Improving assessment of climate risk and strengthening project resilience to a changing climate is crucial to better adapt to climate change. To better share experience and insight into integrating climate change adaptation into project planning and implementation experts from the European Investment Bank and six other European partners involved in climate finance have jointly developed a new practical guide.
Entitled Integrating Climate Change Information and Adaptation in Project Development: Emerging Experience from Practitioners the guide seeks to help practitioners assess climate change risks and vulnerabilities and better integrate structural or non-structural adaptation measures into project planning, design and implementation. The overall aim is to help make projects and investments more resilient to the effects of climate change and to implement adaptation measures that reinforce the climate resilience of goods, people, economies and territories of the beneficiaries.
The Paris Agreement on climate change, adopted in December 2015, adds momentum to the need for practical approaches in support of climate change adaptation, in order to scale up action on strengthening climate resilience. The emerging experience of experts from European financing institutions and the European Commission provides insights into how these climate issues can be best integrated into project development and implementation.

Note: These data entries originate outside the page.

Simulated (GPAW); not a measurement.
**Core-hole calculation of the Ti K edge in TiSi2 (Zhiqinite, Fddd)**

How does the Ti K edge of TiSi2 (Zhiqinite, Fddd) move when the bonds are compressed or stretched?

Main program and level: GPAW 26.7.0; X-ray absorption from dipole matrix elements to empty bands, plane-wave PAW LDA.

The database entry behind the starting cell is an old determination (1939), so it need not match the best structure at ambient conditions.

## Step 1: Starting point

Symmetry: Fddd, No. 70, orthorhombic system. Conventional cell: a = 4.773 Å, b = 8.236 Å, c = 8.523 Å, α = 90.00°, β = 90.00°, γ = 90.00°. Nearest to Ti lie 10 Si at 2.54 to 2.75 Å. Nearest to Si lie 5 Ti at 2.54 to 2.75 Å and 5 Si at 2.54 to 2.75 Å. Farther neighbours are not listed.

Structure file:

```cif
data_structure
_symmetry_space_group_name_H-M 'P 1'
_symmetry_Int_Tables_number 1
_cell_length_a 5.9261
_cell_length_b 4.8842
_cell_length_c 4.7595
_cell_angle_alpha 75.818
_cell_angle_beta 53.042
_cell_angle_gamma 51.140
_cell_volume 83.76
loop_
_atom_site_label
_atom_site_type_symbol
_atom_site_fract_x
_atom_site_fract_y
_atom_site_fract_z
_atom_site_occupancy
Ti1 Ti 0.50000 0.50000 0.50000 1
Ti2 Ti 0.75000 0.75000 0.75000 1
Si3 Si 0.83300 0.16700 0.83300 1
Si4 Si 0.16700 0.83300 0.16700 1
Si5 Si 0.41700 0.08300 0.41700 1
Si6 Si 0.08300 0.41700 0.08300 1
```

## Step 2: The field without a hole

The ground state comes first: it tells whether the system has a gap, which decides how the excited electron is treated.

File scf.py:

The note is based on the emerging experience of experts from seven European institutions working together under the umbrella of the European Financing Institutions Working Group on Adaptation to Climate Change (EUFIWACC).
The group comprises Agence Française de Développement (AFD), the Council of Europe Development Bank (CEB), the European Bank for Reconstruction and Development (EBRD), the European Commission’s Directorate-General for Climate Action (DG CLIMA), the European Investment Bank (EIB), KfW Development Bank (KFW), and the Nordic Investment Bank (NIB).
The note further benefited from the technical expertise of experts from the JASPERS partnership (Joint Assistance to Support Projects in European Regions) and the Climate Service Center Germany (GERICS), as well as an advisory group of consultancies.
The group considers the document a continuous learning process that should and will evolve in a context where new tools for decision-making under uncertainty are needed, and where the track record regarding best practices or specific due diligence is still developing.